So context is everything is one point I’m making here, I guess. But in any context, what Shizuka is doing to Naoki is abominable. Whatever made her the way she is, she’s cold as ice and clearly has no moral compass whatsoever. I don’t know if she’s the most twisted Takopii character, but she may be the most dangerous (though Takopii would give her a run for her money). That Naoki-kun is ensnared by her partly because her double eyelids resemble those of his mother and brother – the first whose love he craves and can never have (because she has none to give), the second he aspired to be and never can – is especially tragicomic.

This all culminates in Shizuka “asking” Naoki to take the fall for her. She seals this with a kiss and a lie about “waiting for him”, maybe the most chilling moment in the series so far. Notably, Takopii could have chosen this moment to apply the lessons he seemed to have learned at the end of Episode 3, but he does nothing. And this is where Junya enters the picture. And Junya is at the heart of all the questions posed in the first four paragraphs. What’s the deal with him – what’s he hiding? When does the dark side reveal itself and the knife come out of the sleeve?

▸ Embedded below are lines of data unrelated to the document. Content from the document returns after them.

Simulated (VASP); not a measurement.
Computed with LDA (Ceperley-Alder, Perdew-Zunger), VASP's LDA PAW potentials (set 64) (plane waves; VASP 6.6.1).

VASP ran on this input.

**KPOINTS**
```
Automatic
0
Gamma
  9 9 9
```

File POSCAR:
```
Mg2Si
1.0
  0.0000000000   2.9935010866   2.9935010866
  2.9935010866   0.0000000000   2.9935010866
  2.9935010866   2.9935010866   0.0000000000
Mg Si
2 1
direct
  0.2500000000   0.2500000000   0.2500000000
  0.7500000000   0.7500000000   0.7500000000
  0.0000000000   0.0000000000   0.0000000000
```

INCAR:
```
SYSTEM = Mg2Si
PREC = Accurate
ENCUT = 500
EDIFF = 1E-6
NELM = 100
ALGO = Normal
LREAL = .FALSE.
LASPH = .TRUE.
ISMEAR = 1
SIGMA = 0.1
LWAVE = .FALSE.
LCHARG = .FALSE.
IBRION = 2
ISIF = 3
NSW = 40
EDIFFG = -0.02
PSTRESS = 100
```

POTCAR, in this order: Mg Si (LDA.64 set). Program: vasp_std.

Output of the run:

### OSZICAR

We don’t trust that Junya is what he appears to be – and why should we, based on everyone else? Neither does Naoki of course, and for much the same reason – he believes he has no one in his life who accepts him for who he is. The tragedy here is if Junya was that person all along, and all of Naoki’s abuse from his mother made him incapable of seeing it. By all accounts Junya means what he says, is fully aware of how fucked up his mother is, and desperately wants to help his little brother save himself. It took Naoki reaching the lowest possible ebb to finally put himself in Junya’s hands – which will make it an unbelievable betrayal even by Taizan standards if Junya is no better than any of these other sociopaths.